Question

Find all the values of $x$ , if the trigonometric equation $\sin \left( {2x} \right) = 4\cos \left( x \right)$ holds.

Answer 1

Hint : First of all let’s look at the given trigonometric equation. And then we use some suitable formulae we know and solve for the value of $x$ . We finally arrive at a simple trigonometric equation. From that equation, we can easily determine the value of $x$ .

Complete step-by-step answer :
First of all, let’s look at the given trigonometric equation.
$\sin \left( {2x} \right) = 4\cos \left( x \right)$ ,
Let’s use the suitable formulae, the suitable formula is
$\sin \left( {2x} \right) = 2\sin x\cos x$
Let’s apply the above formula in the given trigonometric equation, we get
$\sin \left( {2x} \right) = 2\sin x\cos x = 4\cos x$
$\Rightarrow 2\sin x\cos x = 4\cos x$ ,
Let’s divide the whole equation by 2, we get
$\Rightarrow \sin x\cos x = 2\cos x$ ,
Let’s take all the expressions into one side of the equation.
$\Rightarrow \sin x\cos x - 2\cos x = 0$ ,
Let's use the $\cos x$ term in both expressions.
$\Rightarrow \cos x\left( {\sin x - 2} \right) = 0$ ,
We know that, if $ab = 0 \Rightarrow a = 0$ or $b = 0$ , so by applying this algorithm to the above equation, we get
$\Rightarrow \cos x = 0$ or $\sin x - 2 = 0$ ,
On further simplifications, we get
$\Rightarrow \cos x = 0$ or $\sin x = 2$
But we know that the value of $\sin x$ lies between $- 1$ and $1$ .
Therefore there is no $x$ such that $\sin x = 2$
Now we left only with the equation, that is
$\cos x = 0$ ,
We have the values of x when $\cos x = 0$ is $x = 2n\pi \pm \dfrac{\pi }{2}$ .
So, The values of $x$ that satisfy the trigonometric equation $\sin \left( {2x} \right) = 4\cos \left( x \right)$ are the same as the equation $\cos x = 0$ , that is $x = 2n\pi \pm \dfrac{\pi }{2}$ .

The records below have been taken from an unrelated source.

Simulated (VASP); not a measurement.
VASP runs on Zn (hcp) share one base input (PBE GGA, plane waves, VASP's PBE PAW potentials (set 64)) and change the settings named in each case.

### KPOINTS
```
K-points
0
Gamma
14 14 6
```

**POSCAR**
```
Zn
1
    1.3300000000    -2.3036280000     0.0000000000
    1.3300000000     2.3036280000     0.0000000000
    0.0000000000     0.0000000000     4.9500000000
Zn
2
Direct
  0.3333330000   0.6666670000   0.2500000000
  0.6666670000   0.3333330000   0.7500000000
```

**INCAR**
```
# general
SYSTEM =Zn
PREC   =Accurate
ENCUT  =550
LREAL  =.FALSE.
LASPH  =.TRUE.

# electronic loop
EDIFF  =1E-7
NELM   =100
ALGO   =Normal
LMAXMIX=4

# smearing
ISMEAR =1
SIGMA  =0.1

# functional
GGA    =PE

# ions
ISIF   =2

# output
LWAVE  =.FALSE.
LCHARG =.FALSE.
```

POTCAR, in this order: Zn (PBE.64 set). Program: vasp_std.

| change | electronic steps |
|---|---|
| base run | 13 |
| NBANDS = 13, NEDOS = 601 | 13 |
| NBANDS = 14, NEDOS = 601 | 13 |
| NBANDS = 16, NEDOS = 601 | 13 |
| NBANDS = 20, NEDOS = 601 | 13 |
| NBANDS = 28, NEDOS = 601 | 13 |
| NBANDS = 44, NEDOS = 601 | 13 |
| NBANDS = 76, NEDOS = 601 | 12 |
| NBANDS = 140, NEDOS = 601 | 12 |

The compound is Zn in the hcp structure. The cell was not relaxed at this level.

Note : Observe the given trigonometric equation $\sin \left( {2x} \right) = 4\cos \left( x \right)$ everyone tries to cancel out the term $\cos x$ after some simplification. But we should not cancel them when it is equal to $0$ . Since we cancel the $\cos x$ term we will leave out only with the term $\sin x = 2$ which has no solutions. So, we must be careful while canceling the terms not only in the trigonometry, we should also check the term whether it can be equal to $0$ or not while we are going to cancel it.